OSOP featured Professor Rokstrom’s 2016 WWF climate lecture at the outset of this project. In that brilliant lecture he frames our required global responses to the climate crisis with the Paris Agreement targets, underpinned by the United Nations’ Sustainable Development Goals.

What fascinated me from the outset is that the SDG’s perfectly fit into the permaculture ethical framework of personal, social and ecological values and objectives.  I would go further to say:

  • The Paris agreement sets the global agenda for climate – giving us the carbon law.
  • SDG’s give us the targets and indicators, it breaks the above down into objectives
  • Permaculture design gives us to the tools and the concepts with which to meet the SDG’s.

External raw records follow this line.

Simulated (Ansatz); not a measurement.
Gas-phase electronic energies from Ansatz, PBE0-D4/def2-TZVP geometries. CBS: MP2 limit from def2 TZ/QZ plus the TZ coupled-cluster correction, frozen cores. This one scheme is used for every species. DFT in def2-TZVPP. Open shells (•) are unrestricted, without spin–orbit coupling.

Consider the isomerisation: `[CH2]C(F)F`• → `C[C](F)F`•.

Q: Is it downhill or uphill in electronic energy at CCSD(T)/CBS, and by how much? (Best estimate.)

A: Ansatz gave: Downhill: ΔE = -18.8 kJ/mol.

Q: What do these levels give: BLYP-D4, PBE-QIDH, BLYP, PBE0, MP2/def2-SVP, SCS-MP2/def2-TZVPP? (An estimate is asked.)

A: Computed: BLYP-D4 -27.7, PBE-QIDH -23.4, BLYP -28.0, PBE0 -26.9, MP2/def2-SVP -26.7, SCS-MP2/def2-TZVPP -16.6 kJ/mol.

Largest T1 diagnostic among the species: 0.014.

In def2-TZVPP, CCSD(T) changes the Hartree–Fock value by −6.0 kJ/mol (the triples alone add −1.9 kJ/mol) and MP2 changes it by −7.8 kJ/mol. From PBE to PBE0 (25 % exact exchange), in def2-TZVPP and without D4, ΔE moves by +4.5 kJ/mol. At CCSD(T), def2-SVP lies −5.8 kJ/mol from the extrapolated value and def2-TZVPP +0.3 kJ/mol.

As Professor Rokstrom says in his key lectures, if we can meet the SDG’s by 2030 then we can solve the climate crisis at the same time. climate, poverty and sustainability are of course intertwined with each other. In this new video below, shorter and punchier than the 2016 offering, he takes the key themes from the first lecture and sets them against a background of exponential transition. Recommended watching for anyone with a serious eye on what is going on with Climate Change and societal and economic transformation it demands.

Key concepts:

  • A journey of 35 foot steps takes me from here to the doors of this theatre.
  • A journey of 35 exponential footsteps takes me from here to Mars.

This is what Rokstrom means by a journey of exponential change, we are on our way to a new reality.

” My friends let me invite you on a transformational journey”

When we revisit the Paris Accord, we are reminded that we are on a journey to a carbon zero economy by 2050 and on path that aims to end extreme poverty by 2030.


Paris agreement targets

What Rokstrom calls the carbon law is reflected in the graph, a halving of emissions each decade – an exponential transition to a new reality.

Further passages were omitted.